Comment: Augustine's 'Confessions' is among the most important books ever written. One of the first autobiographical works in the modern sense, it also represents the first time a psychological and theological enterprise were combined. It also helps to bridge the gap between the Classical world and the Medieval world, exhibiting strong elements identifying with each of those major historical periods.

Most undergraduates in the liberal arts encounter the book at some point; all seminarians do (or should!). Many adults find (or rediscover) the book later, after school. For many in these categories, there are concepts, narrative strands and historical data new and unusual for them. However, Augustine's 'Confessions' is still generally more accessible in many ways that truly classical pieces; it has interior description as well as external reporting that we are familiar with in modern writing.

The 'Confessions' shows Augustine's personality well - he was a passionate person, but his focus wavered for much of his life until finally settling upon Christianity and the Neoplatonic synthesis with this faith. Even while remaining a passionate Christian and rejecting the sort of dualism present in the Manichee teachings, he varied between various positions within these systems. Augustine's varied thought reaches through many denominational and scholarly paradigms.
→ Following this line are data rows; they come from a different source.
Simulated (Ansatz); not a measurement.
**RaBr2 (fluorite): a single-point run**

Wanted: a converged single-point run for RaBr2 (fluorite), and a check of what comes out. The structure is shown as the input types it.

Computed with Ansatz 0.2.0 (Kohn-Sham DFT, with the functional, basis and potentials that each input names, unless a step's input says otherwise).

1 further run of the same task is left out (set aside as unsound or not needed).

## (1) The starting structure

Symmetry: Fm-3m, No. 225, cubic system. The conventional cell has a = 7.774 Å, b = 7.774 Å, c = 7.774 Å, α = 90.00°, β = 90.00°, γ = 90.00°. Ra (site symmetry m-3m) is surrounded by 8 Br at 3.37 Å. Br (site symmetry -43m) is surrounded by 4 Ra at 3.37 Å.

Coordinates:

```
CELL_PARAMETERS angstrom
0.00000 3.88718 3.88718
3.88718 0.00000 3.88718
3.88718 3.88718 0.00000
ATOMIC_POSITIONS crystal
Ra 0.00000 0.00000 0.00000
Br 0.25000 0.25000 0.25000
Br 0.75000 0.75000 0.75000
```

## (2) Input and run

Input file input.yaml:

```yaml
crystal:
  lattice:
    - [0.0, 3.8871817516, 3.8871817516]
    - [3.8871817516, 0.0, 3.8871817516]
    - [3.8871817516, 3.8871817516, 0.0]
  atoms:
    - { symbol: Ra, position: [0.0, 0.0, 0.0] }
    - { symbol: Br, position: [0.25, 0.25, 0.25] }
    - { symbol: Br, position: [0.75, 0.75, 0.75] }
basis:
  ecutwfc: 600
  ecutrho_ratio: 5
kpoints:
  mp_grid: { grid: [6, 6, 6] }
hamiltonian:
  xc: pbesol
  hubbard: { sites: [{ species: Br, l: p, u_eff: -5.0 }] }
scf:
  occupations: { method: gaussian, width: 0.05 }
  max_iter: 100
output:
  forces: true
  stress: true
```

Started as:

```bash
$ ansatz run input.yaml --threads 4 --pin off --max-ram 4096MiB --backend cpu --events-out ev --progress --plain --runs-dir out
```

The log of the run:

The 'Confessions' are divided into thirteen chapters, termed 'Books' - the first ten of the books are autobiographical, with Augustine describing both events in his life as well as his philosophical and religious wanderings during the course of his life. The text is somewhat difficult to take at times, as this is writing with a purpose, as indeed most autobiographies are. The purpose here at times seems to be to paint Augustine in the worst possible light (the worse his condition, the better his conversion/salvation ends up being); at other times, one gets a sense (as one might get when reading the Pauline epistles) that there is some significant degree of ego at work here (Paul boasts of being among the better students, and so does Augustine, etc.).

Augustine also uses his Confessions as a tract against the Manichean system - once a faithful adherent, Augustine later rejects the Manichean beliefs as heretical; however, one cannot get past the idea that Augustine retained certain of their intellectual aspects in his own constructions even while denouncing them in his official life story.

The whole of the conversion turns on two primary books - Book Seven, his conversion to the Neoplatonic view of the world, including the metaphysics and the ethics that come along with this system; and Book 8, which describes his conversion to Christianity proper. This is where perhaps the most famous directive, 'Tolle! Lege!' ('Take and read!') comes from - Augustine heard a voice, and he picked up the nearest book, which happened to be a portion of the Pauline epistles, arguing against the undisciplined lifestyle Augustine lived. Scholars continue to debate whether Augustine's conversion to Christianity was more profound or more important than his conversion to Neoplatonism; in any event, Christianity interpreted through a Platonic framework became the norm for centuries, and remains a strong current within the Christian world view; Protestant reformers as they went back to the 'original bible' in distinction from the Catholic interpretations of the day also went back to the 'original Augustine' for much of their theology.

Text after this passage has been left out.